Why small town Jews buried their dead in big cities — and what those journeys reveal today
Funeral trains linked isolated Jews to larger communities, revealing how belonging could stretch across counties, rail lines, and faiths

An AI-generated image of mourners loading a coffin onto a train. Graphic by Canva AI
The train that carried John Friday’s body from Athens, Ohio, in October 1886, was headed three hours west to Cincinnati for burial at the Walnut Hills Jewish Cemetery.
Yet even as the burial took place far from home, the town he left behind stopped to mourn him. Many businesses closed. The mayor convened an assembly in his honor. Local papers said that no citizen’s death “would have created a greater vacuum in our community.”
In a county with no synagogue and only a handful of Jewish families, the rituals of Jewish burial unfolded across distance — but the grief was local, immediate, and deeply felt. The train carried Friday away. But Athens kept vigil.
His funeral showed something that was once common in small towns across the United States but often forgotten today: for generations, American Jewish life has taken root far from major urban centers and rich stories from American Jewish history can be found even in areas and decades in which no organized Jewish communities were present.
For countless Jewish families in small towns, where there were often no local Jewish cemeteries, the journey to burial became its own ritual — a moment when the town gathered, honored, and then released one of its own for burial among the Jewish people.

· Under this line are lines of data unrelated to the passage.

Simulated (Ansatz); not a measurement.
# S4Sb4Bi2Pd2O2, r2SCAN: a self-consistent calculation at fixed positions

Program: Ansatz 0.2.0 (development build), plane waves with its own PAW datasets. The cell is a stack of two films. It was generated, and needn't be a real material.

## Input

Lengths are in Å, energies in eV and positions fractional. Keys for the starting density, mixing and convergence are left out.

Rabbi Isaac Mayer Wise, arguably the most influential American rabbi of his era, presided over Friday’s burial in Cincinnati. Meanwhile, in Athens, Mayor Judiah Higgins signed a public resolution praising Friday’s “enterprise,” his kindness as “a man dear to all,” and “deep devotion to the interests of his adopted town.” Two places mourning the same man. Two communities claiming him in different ways.
This was not unusual. It was part of a larger pattern. Across the Midwest, the same story repeated itself.
In Chillicothe, Ohio, Moses Bottigheimer died in 1897 after 25 years in business. The local paper noted that Jewish residents were buried in Cincinnati or Columbus because Ross County had no Jewish cemetery; yet even before then, several families had already chosen to honor their loved ones at the town’s own Grandview Cemetery — a reminder that Jewish burial in rural America was never a single story but a series of adaptations, gestures of care and remembrance shaped by circumstances.
Almost 20 years later, in Anderson, Indiana, Louis Loeb passed away after living in the town for more than half a century. He was a fixture of the community, known for quiet acts of charity and for “his loyalty to friends, and always a close adherent to a principle he believed to be right.”
When he died in 1915, a Presbyterian pastor and Reverend George Winfrey of the First Christian Church in Alexandria, a nearby town, conducted the funeral in the family home — a common practice in communities without a local rabbi. After the service, his remains were taken to Cincinnati for burial in the United Jewish Cemetery. The local paper wrote that “Anderson will miss Louis Loeb,” calling him a man whose life had strengthened the town and declaring that his memory would “live for years with those who knew best the many strong and vigorous qualities of the man whose only ambition was to live a quiet and unostentatious life.”
Again and again, in places too small to sustain synagogues or cemeteries, distance did not lessen devotion. Towns gathered around the departed; Jewish families sent their loved ones to cities where a Jewish burial could be completed; and in the space between those two acts, a sacred form of mourning emerged — one marked by the belief that dignity can be shared across many miles.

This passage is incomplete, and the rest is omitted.